2 February 2025 - Presentation of the Lord in the Temple
Mal 3:1-4; Heb 2:14-18; Lk 2:22-40
Homily
Throughout the Christmas season, in our liturgical celebrations, we have celebrated the mystery of the Incarnation, that is, the fact that God wished to become one of us. Throughout the rest of the liturgical year, we celebrate the same mystery in different ways. Today, on the feast of the Presentation of Jesus in the Temple, we celebrate the Incarnation as an encounter -- God's encounter with humanity, expressed symbolically in the meeting in the Temple on the fortieth day after Jesus' birth. In the Rite of Light, which preceded our Eucharistic celebration, we celebrated this same mystery of the Incarnation of God as the coming of Light into our darkness.
The religion of Israel was entirely centered on ritual worship and on the Temple of Israel, the privileged place for this worship. At the same time, the prophets called for conversion of heart, justice and love. Tensions had never been lacking between those in charge of the cult and its laws on the one hand and the prophets on the other. When Jesus appeared, the priests and doctors of the law had imposed themselves on the people, but there were no longer any prophets. The whole of Jesus' teaching will consist in showing that what his Father expects of men is not primarily cultic or ritual observance, but the practice of love, justice and mercy, in the image of his Father's attitude towards us.

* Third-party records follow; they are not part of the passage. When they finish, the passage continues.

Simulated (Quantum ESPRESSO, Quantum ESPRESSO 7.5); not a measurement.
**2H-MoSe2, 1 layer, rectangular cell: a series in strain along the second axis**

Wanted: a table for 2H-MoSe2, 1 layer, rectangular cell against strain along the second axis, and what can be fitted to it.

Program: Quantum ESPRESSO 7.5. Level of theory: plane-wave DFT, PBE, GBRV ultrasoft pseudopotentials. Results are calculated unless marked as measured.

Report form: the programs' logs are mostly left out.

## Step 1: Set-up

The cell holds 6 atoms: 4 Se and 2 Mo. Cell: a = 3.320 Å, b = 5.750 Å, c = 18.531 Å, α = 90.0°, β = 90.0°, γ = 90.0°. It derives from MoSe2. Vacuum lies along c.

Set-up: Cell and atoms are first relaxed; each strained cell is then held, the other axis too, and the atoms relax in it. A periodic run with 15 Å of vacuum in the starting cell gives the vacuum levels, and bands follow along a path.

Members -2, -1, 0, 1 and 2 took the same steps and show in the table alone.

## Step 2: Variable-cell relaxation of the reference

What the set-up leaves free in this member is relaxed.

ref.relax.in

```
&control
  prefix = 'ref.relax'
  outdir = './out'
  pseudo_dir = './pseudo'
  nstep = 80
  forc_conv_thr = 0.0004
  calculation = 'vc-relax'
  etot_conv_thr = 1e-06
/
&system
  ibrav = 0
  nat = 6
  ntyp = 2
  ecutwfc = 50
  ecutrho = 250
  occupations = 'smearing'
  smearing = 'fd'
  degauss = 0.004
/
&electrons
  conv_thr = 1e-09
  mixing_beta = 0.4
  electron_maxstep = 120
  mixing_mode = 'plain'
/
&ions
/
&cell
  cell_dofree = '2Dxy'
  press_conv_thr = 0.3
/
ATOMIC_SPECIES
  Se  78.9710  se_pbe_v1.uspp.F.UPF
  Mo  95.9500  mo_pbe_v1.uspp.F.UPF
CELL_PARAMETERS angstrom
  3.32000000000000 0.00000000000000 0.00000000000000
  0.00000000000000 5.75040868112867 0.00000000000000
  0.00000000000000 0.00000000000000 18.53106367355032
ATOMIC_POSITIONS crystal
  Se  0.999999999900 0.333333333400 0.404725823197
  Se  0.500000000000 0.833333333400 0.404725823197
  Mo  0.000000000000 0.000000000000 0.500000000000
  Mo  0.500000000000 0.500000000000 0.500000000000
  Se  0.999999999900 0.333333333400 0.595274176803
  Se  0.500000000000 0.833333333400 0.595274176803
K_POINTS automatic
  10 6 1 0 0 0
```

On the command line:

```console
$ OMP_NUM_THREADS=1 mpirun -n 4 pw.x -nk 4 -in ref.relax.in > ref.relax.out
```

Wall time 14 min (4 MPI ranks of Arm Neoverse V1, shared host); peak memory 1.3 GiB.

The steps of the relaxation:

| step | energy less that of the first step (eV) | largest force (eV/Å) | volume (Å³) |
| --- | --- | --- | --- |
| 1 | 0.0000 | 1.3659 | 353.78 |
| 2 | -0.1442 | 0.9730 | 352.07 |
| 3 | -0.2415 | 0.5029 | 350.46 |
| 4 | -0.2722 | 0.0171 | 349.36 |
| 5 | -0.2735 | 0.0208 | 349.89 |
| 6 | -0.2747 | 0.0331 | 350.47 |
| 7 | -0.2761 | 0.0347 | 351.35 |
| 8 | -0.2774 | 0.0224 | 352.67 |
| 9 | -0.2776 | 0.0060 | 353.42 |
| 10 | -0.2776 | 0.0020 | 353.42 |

That is why the Evangelist Luke includes this scene in the introduction to his Gospel (chapters 1 and 2), which we have been meditating on throughout the Christmas season. Jesus does come to the Temple with his mother and father, to fulfil a precept of the law. But it is not the priests and doctors of the Law with whom the encounter that symbolizes God's encounter with humanity takes place. They are two of Yahweh's poor. Simeon did not belong to the priestly caste. He was simply a ‘just and religious man who awaited the Consolation of Israel’. Anna was a widow who had spent her whole life in the Temple praising God. Both of them had poor hearts and were able to see God, recognizing the presence of God's messenger in the child presented that day in the Temple.
This first visit of Jesus to the Temple, and the other at the age of 12, also mentioned by Luke, during which Jesus asserts his authority, will be followed by several other visits to the Temple during his public life. These were always encounters between Jesus and the people, as well as confrontations with the agents of worship and the Law.
All these ‘visits’ by Jesus underline the radical change he brought about in the meaning of worship. Since Jesus, what is at the heart of Religion is no longer worship with all its annual, weekly and daily liturgical celebrations. What is at the heart of our religion is the living practice of the Gospel in every aspect of our daily lives: in our private, family and community lives, as well as in our work and the exercise of our civic and ecclesial responsibilities. This is where God is waiting for us and where he meets us constantly. The liturgy is the place where we continually express collectively our faith in this message of Jesus, and where we are continually transformed into an ecclesial community -- the community of those who have put their faith in Jesus of Nazareth.
We are always tempted to revert to an Old Testament mentality which leads us to think that we are good Christians if we attend Sunday Mass and observe the principal precepts of the Church, or that we are good monks if we faithfully observe all our liturgical and other rules. In reality, observing the Sunday Eucharist and all these rules is important, but as a symbolic and sacramental expression of our willingness to let the Gospel transform every moment and every corner of our daily lives. It is then, and only then, that every moment of this faithful observance becomes a moment of Encounter with God.